New Audience. There are gaps of several days now with nothing. Enthusiasts have moved on. Becoming mainstream is not what excites them. So now... instead of rhetoric... we get comments that come from those totally new to the topic. For example: "So when you have 50% of the cars running off batteries you will have a huge percentage that don't need fast charging." That came out of nowhere. It was some newbie just arbitrarily tossing times & quantities into the discussion. Something like that can be even worse than a troll, since the person has no idea what they just did. It makes replying quite difficult too. You have no context. How involved did that poster want to be? Were they just making a comment and moving on, or were they attempting to engage in a constructive exchange? I didn't have any clue and just hoped for the best with: Where are you getting numbers from? Think about what "huge" and "need" supposedly represent. What does it mean for a household with only 120-volt charging? That only fulfills a minimum for a single vehicle. Those not living in a home (apartment, condo, townhouse) will face even greater challenge. Being able to fast-charge is very much part of the formula for growth.

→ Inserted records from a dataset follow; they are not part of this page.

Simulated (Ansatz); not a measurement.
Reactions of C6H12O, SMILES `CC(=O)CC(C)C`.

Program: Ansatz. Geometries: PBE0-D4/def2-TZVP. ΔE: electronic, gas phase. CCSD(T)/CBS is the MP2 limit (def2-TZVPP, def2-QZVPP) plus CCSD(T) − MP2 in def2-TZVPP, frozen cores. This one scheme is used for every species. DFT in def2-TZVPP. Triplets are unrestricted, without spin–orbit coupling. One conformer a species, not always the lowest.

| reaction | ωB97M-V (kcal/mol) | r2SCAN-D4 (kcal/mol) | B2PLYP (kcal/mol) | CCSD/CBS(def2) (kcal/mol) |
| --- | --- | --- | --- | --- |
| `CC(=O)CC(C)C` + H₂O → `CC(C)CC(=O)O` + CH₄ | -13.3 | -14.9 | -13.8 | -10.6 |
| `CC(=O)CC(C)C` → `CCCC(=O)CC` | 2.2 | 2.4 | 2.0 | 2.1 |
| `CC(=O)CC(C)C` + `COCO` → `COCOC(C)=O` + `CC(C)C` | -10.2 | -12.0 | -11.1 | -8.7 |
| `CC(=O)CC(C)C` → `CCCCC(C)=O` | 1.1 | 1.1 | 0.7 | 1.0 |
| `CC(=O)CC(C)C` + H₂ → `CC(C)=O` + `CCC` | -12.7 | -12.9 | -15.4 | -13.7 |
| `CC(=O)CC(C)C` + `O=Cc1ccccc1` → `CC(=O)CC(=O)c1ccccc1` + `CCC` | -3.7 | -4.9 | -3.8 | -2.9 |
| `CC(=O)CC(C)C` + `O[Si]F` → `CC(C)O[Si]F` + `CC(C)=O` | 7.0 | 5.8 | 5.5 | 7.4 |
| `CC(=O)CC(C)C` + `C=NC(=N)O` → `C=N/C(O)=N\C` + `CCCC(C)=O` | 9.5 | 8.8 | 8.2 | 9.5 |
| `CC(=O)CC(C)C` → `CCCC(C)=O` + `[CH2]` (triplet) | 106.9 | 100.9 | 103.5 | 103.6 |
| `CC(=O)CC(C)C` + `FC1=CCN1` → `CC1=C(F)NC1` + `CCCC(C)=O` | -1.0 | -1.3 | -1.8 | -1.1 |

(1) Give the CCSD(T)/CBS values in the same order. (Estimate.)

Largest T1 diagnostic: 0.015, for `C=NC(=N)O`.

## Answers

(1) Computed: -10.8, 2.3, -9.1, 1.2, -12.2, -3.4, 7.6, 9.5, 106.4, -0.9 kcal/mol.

|1-17-2021||Delay & Patience. I followed up the previous post from several days ago with: Slow ramp-up with a focus on profitability is not a mind-boggling concept. It's called good business. Remember, the goal is to actually change the status quo. Rushing to push a new interest can turn that demand into a trend, something easily dismissed as temporary. Think about the true customer... dealers. The last thing they want to deal with is a rush on something that doesn't show promise of sustainability. This is why they couldn't care less about hype. They simply don't bother initially, unless a consumer is willing to pay a premium markup. In the meantime, the supposed "delay" is actually serving a very useful purpose. This has been a fundamental part of Toyota success. They rollout to the devoted, those who collect & share real-world data. That is what plays a major role in what ultimately sways the dealer. Also in the meantime, Toyota is able to pursue the profit part by negotiating realistic volume contracts. Too few or too many results in losses. Finding the right balance isn't easy, but it vital to ensuring their isn't waste. In short, the opportunity is not being overlooked. It just requires patience.|
Too Late. The need is now. This is far too late: "What traditional carmakers need now is to milk very profitable ICE vehicles to have money to finance the transition to electric mobility." That is what happens when people don't pay attention. Opportunity is missed, as I pointed out: No, it's too late for that. The last thing we want is a push for more guzzlers. 10 years ago, that was the advice. This is how hybrid rollout was funded for Toyota, who has successfully spread that technology across their entire fleet. Now, adding a plug in a sustainable & profitable manner is quite realistic. We have seen that here already with Prius & RAV4 hybrids. In China, the Corolla hybrid also offers a plug. Remember, the primary purpose of the Toyota hybrids was to reduce SMOG related emissions. Following that was CARBON related emission. Their "SULEV" and "PZEV" ratings meant nothing to those obsessed with MPG. But all these years later... from ICE vehicle profit... the hybrids offer extremely high MPG too. Focus must be on all things with a plug now. Phasing out traditional offerings is essential. Profit must come from other sources now.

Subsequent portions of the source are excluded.